LuLu Group launched four SWFT convenience stores in late May 2026. The stores sit at Al Rabi and Al Khurais metro stations in Riyadh, an Aramco fuel station in Al Ruwaid, and an ADNOC distribution point in Al Ahsa. The company aims to open 100 of these stores by 2030.

Most media coverage calls this a simple expansion. In reality, it is a test of consumer behavior. For decades, Saudi retail has relied on families driving to large hypermarkets for a big weekly shop. LuLu is trying to find out if those same shoppers will now buy smaller items on their way to work or back home.

The new Riyadh Metro makes this test possible, but success is not guaranteed.

“Most media coverage calls this a simple expansion. In reality, it is a test of consumer behavior.”

Lessons from Failed Formats

Global retail history shows that building small stores does not automatically create small-shop habits.

Amazon Fresh (UK): Amazon launched high-tech convenience stores in London in 2021. The stores used cameras and sensors instead of cashiers, and the bet was that the technology would pull shoppers off their existing routes. It did not. By late 2025, all remaining locations had closed.

Costa Coffee (UK): Costa closed more than 22 transit-hub kiosks recently. Transit operators set the rents, and those rents are priced for consistent footfall across the day. A station kiosk gets two busy hours and long stretches of almost nothing. If ridership drops or commuters walk past, the store loses money quickly.

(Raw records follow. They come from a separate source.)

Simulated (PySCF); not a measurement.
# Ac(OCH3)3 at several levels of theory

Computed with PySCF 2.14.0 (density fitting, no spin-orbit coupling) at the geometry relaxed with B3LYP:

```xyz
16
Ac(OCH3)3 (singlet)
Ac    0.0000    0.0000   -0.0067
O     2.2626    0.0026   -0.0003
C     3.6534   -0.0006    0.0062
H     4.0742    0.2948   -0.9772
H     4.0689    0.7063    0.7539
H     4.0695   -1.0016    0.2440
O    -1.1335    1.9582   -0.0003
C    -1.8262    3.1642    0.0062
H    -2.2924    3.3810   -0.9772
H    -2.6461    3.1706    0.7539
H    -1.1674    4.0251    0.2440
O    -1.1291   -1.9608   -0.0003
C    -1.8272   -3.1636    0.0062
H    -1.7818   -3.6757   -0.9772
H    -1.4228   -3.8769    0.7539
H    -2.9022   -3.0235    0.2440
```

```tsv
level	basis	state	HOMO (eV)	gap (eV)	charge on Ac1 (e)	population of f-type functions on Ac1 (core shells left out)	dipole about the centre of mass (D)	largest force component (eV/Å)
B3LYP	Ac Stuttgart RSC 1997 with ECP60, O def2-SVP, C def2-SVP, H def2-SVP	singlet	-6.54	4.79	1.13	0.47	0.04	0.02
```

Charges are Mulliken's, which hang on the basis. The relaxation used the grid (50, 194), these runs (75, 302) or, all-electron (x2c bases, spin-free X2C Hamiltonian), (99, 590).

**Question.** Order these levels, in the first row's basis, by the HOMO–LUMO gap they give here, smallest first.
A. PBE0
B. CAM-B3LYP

Tesco Fresh & Easy (US): British retailer Tesco lost $1.6 billion trying to bring small grocery stores to America. Tesco designed the stores around a daily shopping habit that American consumers had never developed, then placed them on the wrong side of the road for the drive home. The behaviour the format needed did not exist in that market.

The Local Challenges

To succeed, LuLu must deal with three specific challenges in Saudi Arabia:

The Commute Habit: Many Saudi commuters use ride-hailing apps or private drivers. They often step straight from the metro exit into a car, leaving no time to stop and shop at a station kiosk.

Quick-Commerce Apps: Apps like HungerStation and Nana already dominate the market for fast, small grocery deliveries. LuLu is competing against the phone in the customer’s hand.

Supply Chain Costs: Delivering small batches of fresh food daily to tiny stores across a busy city is much more expensive and complicated than sending full trucks to a giant hypermarket.

The Bottom Line

LuLu’s strategy splits its risks. The petrol station stores are safer because Saudis already have a strong habit of stopping for fuel, coffee, and snacks. The metro stations are the real gamble because public transit habits are still brand new.

Because LuLu is starting small and using its existing warehouses, the initial financial risk is low. The next 18 months will give LuLu the data it needs to decide if it should actually build all 100 stores.

Signal source: ‘LuLu launches SWFT convenience stores in Saudi Arabia’, Saudi Gazette, 28 May 2026.